Researchers combine low-cost tactile sensor with machine learning to develop robots that feel

Researchers from ETH Zürich have announced that they have leveraged machine learning to develop a low-cost tactile sensor. The sensor can measure force distribution in high resolution and with high accuracy. Those features enable the robot arm to grasp sensitive, fragile objects with more dexterity. Enabling robotic grippers to feel is very important to making them more efficient.

In humans, our sense of touch allows us to pick up fragile or slippery items with our hands without fear of crushing or dropping the item. If an object is about fall through our fingers, we are able to adjust the strength of our group accordingly. Scientists want robotic grippers that pick-up products to have a similar type of feedback as humans get from our sense of touch. The new sensor that the researchers have created is said to be a significant step towards a "robotic skin."

The sensor consists of an elastic silicone skin with colored plastic microbeads and a regular camera fixed to its underside. The vision-based sensor can see when it comes in contact with an object, and an indentation appears in the silicone skin. The contact changes the pattern of the microbeads that can be registered by the fisheye lens on the underside of the sensor. Changes in the pattern of the microbeads is used to calculate the force distribution on the sensor.

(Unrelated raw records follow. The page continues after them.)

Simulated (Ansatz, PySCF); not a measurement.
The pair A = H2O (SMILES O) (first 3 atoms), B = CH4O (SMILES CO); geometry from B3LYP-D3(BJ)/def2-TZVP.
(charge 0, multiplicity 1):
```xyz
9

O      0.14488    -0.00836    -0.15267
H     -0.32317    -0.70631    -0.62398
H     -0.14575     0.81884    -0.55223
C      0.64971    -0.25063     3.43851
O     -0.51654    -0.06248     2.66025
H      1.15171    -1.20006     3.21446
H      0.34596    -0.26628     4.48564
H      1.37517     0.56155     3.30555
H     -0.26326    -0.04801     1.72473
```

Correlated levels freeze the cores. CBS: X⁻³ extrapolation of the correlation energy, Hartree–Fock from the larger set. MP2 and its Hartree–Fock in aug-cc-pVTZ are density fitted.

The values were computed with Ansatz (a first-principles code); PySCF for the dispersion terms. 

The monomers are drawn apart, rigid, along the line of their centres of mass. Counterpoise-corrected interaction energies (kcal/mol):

The robotic skin the scientists came up with can distinguish between several forces acting on the sensor surface and calculate them with high degrees of resolution and accuracy. The team can determine the direction from which the force is acting. When calculating the forces that are pushing the microbeads and in which directions, the team uses a set of experiments and data.

This approach allows the team to precisely control and systematically vary the location of the contact, the force distribution, and the size of the object making contact. Machine learning allows the researchers to record several thousand instances of contact and precisely match them with changes in the bead pattern. The team is also working on larger sensors that are equipped with several cameras and can recognize objects of complex shape. They are also working to make the sensor thinner.